Russian Lyrics

Chapter 5

Chapter 5775 wordsPublic domain

In 1853 at the opening of the Crimean war, his patriotic hymn, "To Russia," appeared in the Woronisher _Times_. This was received with applause and a circle of intelligent men gathered about him who were friendly and helpful in their disposition toward him. In 1856 Count Alexis Tolstoy, the great poet, prepared a volume of his poems for publication and the imperial family sent him costly gifts. His condition became improved and by 1859 he had amassed a capital of two thousand roubles, with which he opened a book-shop, hoping to enlighten the darkness of his country. To this ideal he gave all his strength and his money. In 1860 Nikitin went to Petersburg and Moscow to establish connections with the leading publishing houses; from which no small literary acquaintance arose. In the Spring of 1861 he suffered from a throat trouble which developed into bronchial tuberculosis of which he died on October 16, 1861. His trials with his father and those caused by his father's extreme intemperance were considered to have greatly hastened his lamented death.
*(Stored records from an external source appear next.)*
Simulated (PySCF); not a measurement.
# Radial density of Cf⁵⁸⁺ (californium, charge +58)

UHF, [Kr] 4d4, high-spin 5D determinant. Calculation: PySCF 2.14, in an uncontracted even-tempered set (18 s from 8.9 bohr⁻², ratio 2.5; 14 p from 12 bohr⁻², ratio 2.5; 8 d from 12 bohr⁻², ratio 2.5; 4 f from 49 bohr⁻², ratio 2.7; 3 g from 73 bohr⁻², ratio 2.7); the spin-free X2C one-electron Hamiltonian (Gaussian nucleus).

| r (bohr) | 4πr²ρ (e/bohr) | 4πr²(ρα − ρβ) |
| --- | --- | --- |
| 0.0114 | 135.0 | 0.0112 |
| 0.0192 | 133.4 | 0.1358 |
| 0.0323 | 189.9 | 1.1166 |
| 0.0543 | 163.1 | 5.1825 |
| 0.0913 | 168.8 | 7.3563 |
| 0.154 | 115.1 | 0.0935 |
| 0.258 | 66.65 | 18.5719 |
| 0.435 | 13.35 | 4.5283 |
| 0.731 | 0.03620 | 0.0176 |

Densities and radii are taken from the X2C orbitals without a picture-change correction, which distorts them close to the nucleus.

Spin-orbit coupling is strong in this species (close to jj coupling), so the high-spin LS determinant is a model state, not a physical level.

CONSTANTINE MICHAILOWITSCH FOFANOW was born at Petersburg, May 30, 1862. He is not a highly educated man, and is now living, after a series of misfortunes, happily surmounted, at Gatschina.

SEMIJON JAKOLOWITSCH NADSON was born at Petersburg, December 26, 1862. On his father's side he was of Hebrew extraction. His grandfather had formerly embraced the orthodox faith, and his father, from whom he inherited his musical talent, died in an asylum, in the extreme youth of the poet. His mother, after contracting a second marriage, which ended unhappily, died at the age of thirty-one, of consumption. The boy learned to read and write at the age of four, from an old servant. At nine he had read widely. In 1875 he suffered from religious doubts, and even lost his faith in humanity, but his violin and Nature were still of unfailing support even in this crisis. Before her death his mother had placed him in the second Cadet Corps as a "pensionnaire." At first he did well, but soon he began to neglect his school work for poetry. A poem of his soon appeared in print, and that same year he fell in love with a girl of sixteen who died with rapid consumption; the M.D.B. of his poems. Smitten by this blow, he left the school and went to the Pawlonische Military School. Here he contracted a lung trouble and was sent to the Caucas. He remained there a year, but was always haunted by thought of the military career before him, for which he was morally and physically unfit. His dear dream of the University could not be realized, and on his return he went again to the military school for two years of camp life and maneuvres. In September, 1882, he was made second lieutenant of a Caspian regiment and stationed at Kronstadt. Already the young poet was making himself known through the journals, and in 1884 he left off his hated military service. For a short time he was connected with _Die Woche_, but already signs of tuberculosis had appeared and he found that a journey abroad was indispensable. On the funds raised by influential friends, and the prize awarded him by the Russian Literary Society, he was enabled to go abroad this same year, accompanied by a friend of his mother. He went to Wiesbaden, Nice, Mentonne, Berne, was operated upon three times for the trouble in his foot, but to no avail. His only desire became to return to his native land to die. In the summer of 1885, he went back to Kiew, where for a time he seemed to improve and was able to write some criticisms for the journals. When his left lung gave out, he moved to Yalta in the Crimea. Here he received the glad news that the Academy had given him the Pushkin award of five hundred roubles.

In November he bequeathed all he had written to the literary fund; whose Nadson capital now amounts to more than two hundred thousand roubles from the sale of his works. He died in January, 1889. His body was brought to Petersburg and interred with public honors. His grave, which is near other celebrated Russian writers, is adorned by a bust from the hand of the famous sculptor Antokolsky. His poetry enjoys a popularity beyond that of any one poet in Russian, and has been carried to the eighteenth edition of one hundred and twenty thousand volumes each.

Sketches of the lives of the poets here represented by a single poem are omitted as unnecessary to enjoyment of their work.